Jeremy Allison, a lead developer for the SAMBA team who now works for Google, wrote a piece recently for ZDNet where he discussed some of the reasons he believes open source has a vibrant future. Okay, that's a pithy reduction, but I did provide the link for you to read yourself, so hop to it if you like (though most regulars have already read it, I presume).
Written by John Carroll, Contributor

Jeremy Allison, a lead developer for the SAMBA team who now works for Google, wrote a piece recently for ZDNet where he discussed some of the reasons he believes open source has a vibrant future.

Okay, that's a pithy reduction, but I did provide the link for you to read yourself, so hop to it if you like (though most regulars have already read it, I presume). The point that jumped out at me, however, was the fact that, as the byline stated, "most software development is local activity, done directly for the benefit of people writing it."

Most software written today isn't created to be sold in a box from a software store (or now more likely downloaded from the Internet). Most of it is written in-house, heavily customized, or used in embedded systems, and for most businesses is an external cost, not a source of profit.

I have to agree (though I think he ignores somewhat the competitive advantage aspects of software, irrespective of whether they try to sell the result). Most software IS of the custom variety, which means it has to be done locally in order to enable close interaction between end-users and the people designing and writing the software. This is why I don't fear outsourcing...at all...and I'm a person who makes (almost) his entire living writing software.

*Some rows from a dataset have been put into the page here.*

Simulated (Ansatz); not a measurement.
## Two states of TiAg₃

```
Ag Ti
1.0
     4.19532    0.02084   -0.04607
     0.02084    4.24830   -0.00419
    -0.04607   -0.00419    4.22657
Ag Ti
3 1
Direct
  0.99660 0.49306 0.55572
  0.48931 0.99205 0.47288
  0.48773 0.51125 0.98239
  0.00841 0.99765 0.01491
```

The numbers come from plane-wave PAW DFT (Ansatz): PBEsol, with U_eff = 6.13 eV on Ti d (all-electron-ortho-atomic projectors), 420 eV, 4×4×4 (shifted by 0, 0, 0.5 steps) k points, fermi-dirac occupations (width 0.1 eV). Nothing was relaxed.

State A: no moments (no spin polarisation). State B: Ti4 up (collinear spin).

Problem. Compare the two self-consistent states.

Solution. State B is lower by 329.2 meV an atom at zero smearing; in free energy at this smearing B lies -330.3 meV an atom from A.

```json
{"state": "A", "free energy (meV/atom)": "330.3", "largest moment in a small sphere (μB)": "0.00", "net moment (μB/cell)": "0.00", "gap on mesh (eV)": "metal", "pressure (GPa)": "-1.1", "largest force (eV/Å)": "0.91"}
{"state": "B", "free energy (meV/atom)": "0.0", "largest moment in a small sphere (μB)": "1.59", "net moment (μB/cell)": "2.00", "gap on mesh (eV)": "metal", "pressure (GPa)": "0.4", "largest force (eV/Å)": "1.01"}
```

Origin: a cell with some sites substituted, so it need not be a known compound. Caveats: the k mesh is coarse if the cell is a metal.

I've done a number of pieces on outsourcing (or to be more precise, offshoring). This link points to one of the earliest, though I have many blog posts where Talkbacks were filled with border defenders intent on calling me a bad American for placing "our" jobs at risk. Irrespective of my dislike of a tendency to hide behind national borders as excuse to treat our fellow humans badly (if not wage economic war...tell me why Peru or Colombia, as examples, can be expected to avoid growth of drug-producing plants or resist the siren song of Hugo Chavez's "spend like there's no tomorrow" socialist revolution if the current Congress refuses to sign our free trade agreement with them), outsourcing isn't a risk in IT because most software IS done locally, and REQUIRES local contact with the people who will actually use the software.

I've seen lots of brand new software the development for which was offshored. 99% of the time, byzantine is too kind a word, as it makes you think of elegant churches in Istanbul and not the bureaucratic ineptitude that leads to 16 hours of training to learn a time entry program (I kid you not, as that was my experience at a past contract). There is plenty of scope to offshore maintenance tasks, at least those that don't require real changes in functionality. New functionality, or even more so, NEW software, of necessity must be kept local. If you don't, you end up with a useless glop that you have to use threats and financial pressure to get your employees to use.

Offshoring is no risk to American jobs. It might have been for a brief while as companies figured out how to use the new ability to offshore development and offshored tasks that never should have been offshored, but I think the failures have created a sufficient pile as to dissuade future users of offshore development resources from making the same mistakes.

As to the rest of Mr. Allison's points, as you can expect, I disagree that locally-created software means everything is trending to open source.  Yes, I would say that as I work for Microsoft, but he works for Google, so bias springs from many sources...or rather, one's choice of employer is shaped by the internal conclusions people come to as part of the eternal debate raging inside each technology person's head (which means everybody is biased, present reader included).

Anyway, though it's true that only 15-20% of most software is the packaged proprietary variety, it's also true that 80-90% of the typical software stack is proprietary.  In other words, that proprietary packaged stuff has a lot of bang for the buck, suggesting there is a reason people opt to pay for it.

So, I can have my cake and eat it, too.  Software is created locally, but it does not mean that the majority of software should be open source unless open source somehow matched the bang-for-the-buck "value" of proprietary software.